Wednesday, December 10, 2008

A missed opportunity...


It might seem odd that I should write about Franz Schubert, who really had no great connection with Weimar. Schubert's connection, however, lies with Goethe. I must explain that I've never read anything by Goethe though that isn't to say I haven't tried. After living three years in a town and area that idolizes him, it becomes tiring to hear the name. So I am less inclined, really, to talk about Goethe, as I know little about him and I honestly haven't become very interested. (Hopefully I'm just saving a great artist to appreciate later in life.) Goethe only, perhaps unfortunately, has meaning for me in that his poems have been set to music, and this music has been set by some of my favorite composers, namely Schubert. And even here, the Goethe poems that Schubert set to songs are not as interesting to me as other songs (such as Der Tod und das Mädchen or Der Hirt auf dem Felsen). So why write about Schubert and Goethe in a blog about Weimar?
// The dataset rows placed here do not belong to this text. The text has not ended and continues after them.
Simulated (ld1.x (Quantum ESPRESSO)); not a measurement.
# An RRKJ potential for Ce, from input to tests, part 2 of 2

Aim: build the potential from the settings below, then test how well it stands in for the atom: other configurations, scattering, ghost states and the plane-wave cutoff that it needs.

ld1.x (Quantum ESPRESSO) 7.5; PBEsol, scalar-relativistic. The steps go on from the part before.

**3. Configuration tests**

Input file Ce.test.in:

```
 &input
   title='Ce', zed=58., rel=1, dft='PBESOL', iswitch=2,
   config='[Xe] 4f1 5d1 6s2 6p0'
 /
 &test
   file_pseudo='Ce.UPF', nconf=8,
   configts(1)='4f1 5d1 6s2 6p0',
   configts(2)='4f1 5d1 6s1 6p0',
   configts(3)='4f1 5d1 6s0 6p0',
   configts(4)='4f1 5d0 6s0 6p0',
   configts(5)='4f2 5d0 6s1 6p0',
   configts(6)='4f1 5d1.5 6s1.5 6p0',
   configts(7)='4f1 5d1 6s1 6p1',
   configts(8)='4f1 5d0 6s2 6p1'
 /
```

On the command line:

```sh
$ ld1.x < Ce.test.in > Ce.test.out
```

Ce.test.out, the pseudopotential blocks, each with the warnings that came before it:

Imagine this: Schubert is a teenager, and quite in love with a girl named Therese Grob. He is, however, unable to marry his love at his young age he is not reputable enough as a composer or musician to have financial stability or the status needed to be granted a marriage license in Vienna. So Schubert's dear friend Josef von Spaun takes it upon himself with a great admiration for his friend's music to present the composer to a famous poet, that is Goethe, with whose recognition, Schubert could gain the regard needed to succeed professionally and thus personally. Spaun puts together a compilation of Schubert's setting of Goethe's poems (including such songs as "Gretchen am Spinnrade" and "Erlkönig"), and sends it with a letter to Goethe on April 17, 1816. This letter was ignored.

There are other "what if" instances Goethe had an affair that reached its height in 1815 with a singer named Marianne von Willemer. 10 years later in 1825 she wrote a letter to him saying how she requested Beethoven songs from a music store and was also sent a song set to Geheimes from Goethe's West-oestlicher Divan. Schubert had set Geheimes (op. 14) to music in 1821 and was the only major composer to every do so. Unfortunately, though, Marianne didn't mention the name of the composer was this a lost chance for Goethe to be confronted again with Schubert's name? Interestingly too, is that Marianne was a friend of Anna Milder-Hauptmann, who was a famous singer and sang a song from the same set (Suleika II, op. 31) in Berlin in 1825 she was also a friend of Schubert's.

Schubert tried, though, to have another attempt at gaining Goethe's recognition. It seemed to be important to him. He wrote himself then to Goethe in June 1825. This letter was also ignored.

If Goethe had only taken the time to hear Schubert's songs, and ultimately recognized him, perhaps Schubert would have had a more prosperous, happy, healthful life. If he could have married his first love, perhaps he wouldn't have succumbed to seeking satisfaction in brothels, and wouldn't have contracted syphilis, which led him to his untimely death. He could have perhaps lived far longer than the 31 years he was granted, if only Goethe had paid some attention.

Kenneth Whitton's book Goethe and Schubert: The Unseen Bond sums this up well.